Members of the Moratorium NOW! Coalition hold banner calling for a general strike to combat right-to-work laws passed in Michigan. The demonstration organized by labor unions was held on January 9, 2013. (Photo: Abayomi Azikiwe), a photo by Pan-African News Wire File Photos on Flickr.
Union activists protest at Capitol to welcome GOP lawmakers
11:03 AM, January 9, 2013 |
By Paul Egan
Detroit Free Press Lansing Bureau
LANSING — More than 100 union activists set up a “Walk of Shame” this morning to greet Republican lawmakers as they arrived at the Capitol for a new session of the Legislature.

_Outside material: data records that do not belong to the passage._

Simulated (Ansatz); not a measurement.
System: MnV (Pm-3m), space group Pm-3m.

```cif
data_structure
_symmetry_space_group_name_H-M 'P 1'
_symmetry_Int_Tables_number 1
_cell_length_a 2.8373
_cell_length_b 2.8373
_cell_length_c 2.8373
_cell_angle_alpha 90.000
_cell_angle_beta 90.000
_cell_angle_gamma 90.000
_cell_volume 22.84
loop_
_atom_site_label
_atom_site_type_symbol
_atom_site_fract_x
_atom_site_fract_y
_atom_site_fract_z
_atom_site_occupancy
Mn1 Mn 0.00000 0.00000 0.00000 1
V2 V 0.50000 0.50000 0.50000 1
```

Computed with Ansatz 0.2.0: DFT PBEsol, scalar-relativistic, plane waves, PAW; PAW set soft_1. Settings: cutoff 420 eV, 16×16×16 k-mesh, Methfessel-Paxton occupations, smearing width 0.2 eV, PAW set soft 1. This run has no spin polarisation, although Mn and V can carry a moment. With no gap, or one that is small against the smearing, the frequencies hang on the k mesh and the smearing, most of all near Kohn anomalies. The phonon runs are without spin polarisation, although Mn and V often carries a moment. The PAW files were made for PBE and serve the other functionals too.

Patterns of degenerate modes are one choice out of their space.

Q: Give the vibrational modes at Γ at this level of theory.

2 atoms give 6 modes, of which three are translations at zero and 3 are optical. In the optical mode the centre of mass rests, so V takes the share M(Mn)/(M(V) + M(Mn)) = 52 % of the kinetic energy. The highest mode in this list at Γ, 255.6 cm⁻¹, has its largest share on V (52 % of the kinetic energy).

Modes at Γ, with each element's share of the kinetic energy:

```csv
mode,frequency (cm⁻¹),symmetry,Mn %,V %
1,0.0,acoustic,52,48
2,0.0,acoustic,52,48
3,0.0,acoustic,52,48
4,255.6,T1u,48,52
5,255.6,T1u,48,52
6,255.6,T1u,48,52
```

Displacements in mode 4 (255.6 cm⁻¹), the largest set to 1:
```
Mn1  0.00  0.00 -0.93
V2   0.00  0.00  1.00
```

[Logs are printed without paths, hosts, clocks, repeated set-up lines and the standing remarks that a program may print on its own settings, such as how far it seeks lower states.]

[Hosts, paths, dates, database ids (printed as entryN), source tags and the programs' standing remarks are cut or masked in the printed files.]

But one of the only Republicans to brave the gauntlet — former Lt. Gov. Dick Posthumus, now a senior adviser to Gov. Rick Snyder — walked the path lined on either side with placard-carrying protesters without hearing a single catcall, after nobody recognized him.
“You got off easy,” a Michigan State Police trooper told Posthumus as he entered the Capitol.
“That’s a good thing,” Posthumus replied.
Posthumus appeared unaware of the protest until he was already partly up the main path. Lieutenant governors, like vice presidents, are often the butt of jokes for their supposed anonymity, but Posthumus appears to have slipped into further obscurity since he left the Engler administration for an unsuccessful bid for governor and a stint in the private sector before joining the Snyder administration at the start of 2011.
“It doesn’t take long to be forgotten,” Posthumus told the Free Press.
John Marler, 27, of Detroit, a union steward for Unite Here Local 24 who is a beer vendor at Detroit sports venues, said he would have liked to tell Posthumus: “This is not the way democracy is supposed to work.”
“I didn’t recognize him at all,” he said.
Democrats and unions were enraged in December when the GOP-controlled Legislature passed right-to-work legislation in five days. Snyder, who for two years had said the issue was not on his agenda, came out in favor of the measure and quickly signed it into law. Right-to-work legislation makes it illegal to require financial support of a union as a condition of employment.
“That was the rub for me, with Snyder,” Marler said. “That says something about his leadership.”
Snyder has said he would not have tacked the divisive issue at that time, but he supports freedom of choice for workers. Once it was clear the issue wasn’t going away, he said it was his responsibility as a leader to take a position and get the issue settled as quickly as possible.
Before the noon start of today’s ceremonial session, members of We are Michigan, who organized the demonstration, plan to deliver fresh cookies to lawmakers who opposed right-to-work and “broken cookies for broken promises” to those who opposed it.
Demonstrators chanted, “No union, no peace,” and carried signs with message such as “RTW, Wrong for Michigan,” and placards with photos of Republican lawmakers with the word “Shame” stamped across their faces.
Most lawmakers don’t enter from the front facing Capitol Avenue, instead using entrances off the parking lot on the other side of the building. A smaller group of protesters split off to greet lawmakers at the rear entrance.
Greg McNeilly, president of the Michigan Freedom Fund supporting the right-to-work law, said it’s the union activists who should be ashamed.
“Unfortunately, when it comes to the union thugs and anti-worker lawmakers bullying workers and opposing workplace freedom and equality for all Michigan families, shame seems to be in far too short a supply,” McNeilly said in a news release.
The labor legislation wasn’t the only one that drew protesters. Others carried signs reading. “I stand with Planned Parenthood,” in opposition to abortion legislation passed during the lame-duck session in December.